The first script of Disney’s new movie “Christopher Robin” was written by Alex Ross Perry, one of today’s most distinctive young independent filmmakers. (His most recent film, “Golden Exits,” premièred at Sundance, in 2017, and was released earlier this year.) Perry’s films are marked by characters facing humiliation with aggression and self-scourging; they’re often sharply funny but are always streaked with pain and frustration. It’s not clear how much of Perry’s work is present in the final version of “Christopher Robin”—the story is credited to Greg Brooker and Mark Steven Johnson, and the screenplay to Perry, Tom McCarthy, and Allison Schroeder. Disney was taking few chances, and hedged even more by choosing Marc Forster to direct. Nonetheless, there’s an unusually, and refreshingly, abrasive aspect to “Christopher Robin” that raises it above the usual run of children’s movies, and it’s matched by the abraded surfaces that the movie presents onscreen.
The action starts with young Christopher Robin (Orton O’Brien), whose adventures in the Hundred Acre Wood are about to come to an end. He’ll soon leave for boarding school, and he’s enjoying a sentimental farewell lunch with Pooh (voiced by Jim Cummings) and the other fantastic animals. His coming-of-age, or, rather, his forced march into a maturity that he didn’t seek, is marked by the very appearance of the animals. The movie is a blend of live action and C.G.I., and the creatures, far from the familiarly abstracted and colorful drawings, look like living stuffed animals that have been used and worn out; they’re shaggy, scruffy, faded, and threadbare, with the backing and the seams showing through their washed-out and nearly colorless fur. Leaving these living toys is like leaving the frivolous things of childhood behind, and Christopher is soon pushed far from them—he meets and marries a woman named Evelyn (Hayley Atwell), they have a child, Christopher goes off to fight in the Second World War, and then he returns home wounded.
Most of the movie is set in postwar London and is the story of a midlife crisis. The grown-up Christopher (Ewan McGregor) is an efficiency expert in London at a luggage company that’s in financial crisis. He's already something of a workaholic, whose long hours strain his relationship with Evelyn and with his daughter, Madeline (Bronte Carmichael), who seems to be about ten or eleven years old, but then he’s forced by his boss, Giles Winslow (Mark Gatiss), to work through a weekend that he’d planned to spend with his family at their country cottage, in Sussex. The grimly determined Christopher (whose cost-cutting assignment is meant to save the jobs of his colleagues) pushes ahead alone, driven further into annoyance by his nosy and importunate neighbor, Cecil (Paul Chahidi). Meanwhile, Pooh suddenly finds himself alone, too; he can’t find his friends in the Hundred Acre Wood, and he passes through his tree and comes out the other side in London—in fact, in a garden outside the Robin-family home, where he and Christopher meet again.

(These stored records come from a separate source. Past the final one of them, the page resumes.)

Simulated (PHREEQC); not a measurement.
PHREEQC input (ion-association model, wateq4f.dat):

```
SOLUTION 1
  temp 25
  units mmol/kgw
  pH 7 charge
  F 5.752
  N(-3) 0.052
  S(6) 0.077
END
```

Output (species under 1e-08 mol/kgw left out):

But Christopher is none too happy to see him; a quick surge of sentiment is instantly balanced by frazzled irritation. Brought into the Robin house, Pooh quickly wreaks havoc, and Christopher decides that the easiest way to get rid of Pooh is to take him back to the Hundred Acre Wood. There ensues a train trip, in which Pooh innocently mocks Christopher’s earnestness, labors, and lack of childlike pleasure, and a return to the country, where Christopher ultimately loses patience with Pooh and vents his anger. The movie then trudges through two acts of reconciliation: first, between Christopher and Pooh (along with the other animals), and then between Christopher and Evelyn and, above all, Madeline, who, against her wishes, is about to be sent off to boarding school—and who proves to be quite the intrepid adventurer herself. The story’s overarching theme, of course, is Christopher’s recovery of the joy, wonder, and freedom that inspired his childhood.
It would be disingenuous to say that the movie’s specifics of plot are entirely foreseeable, but the film’s twists and turns fit within a narrow path that leads toward its built-in destination with an inevitable obviousness. Nonetheless, “Christopher Robin” offers the pleasures of its eccentric textures—both the (synthetically) visual ones of the animals and the dramatic ones of some chattery and spiky dialogue that spices the smoothed-out action like cloves stuck in an apple. Pooh’s eternally youthful, impulsive enthusiasm gives rise to some blithe comedy (as well as a perky homage to “The Red Balloon”), as when he asks Christopher, about a train-station ticket clerk, “Why is he in a cage?,” or when Pooh suddenly starts blurting out the words for objects that he sees through a train window.
The secret star of “Christopher Robin,” however, is Eeyore (voiced by Brad Garrett), who, with his sour and cynical asides (“Looks like a disaster; why wasn’t I invited?”), does more than steal the show—he undergirds the action with his heightened sense of doom. The movie’s overarching vision of a return to childhood is about free time and musing—Pooh’s mantra is “Doing nothing often leads to the very best something”—and Eeyore’s dyspeptic sideline carping, his essential negativity, is as much a part of doing nothing as is cheerful and giddy play. (It’s also as much fun.) The familiarly dour donkey is more than a critic; he’s a self-critic. I have no idea whether Eeyore’s dialogue is Perry’s work or that of another writer, but there is an unmistakable resemblance between the donkey and some of Perry’s prime characters. (I’d be curious to know what Perry’s script was like before undergoing rounds of rewrites by Schroeder and McCarthy.)
The movie’s historical context (including a sharp reference to Britain’s endurance of the deadly German bombing campaign) and portrayal of postwar economic hardship lend the action a noteworthy series of talking points that can only be salutary for children whose parents (and even grandparents) were likely too young to remember the Second World War. But the brightest point of political light comes late in the action, and is too central to the dénouement to spoil. Suffice it to say that Christopher offers, in microcosm, a vast political lesson in macroeconomics that was matched by actual and epochal trends in European (and, for that matter, American) postwar society—and that, today, remains a lesson in need of repetition.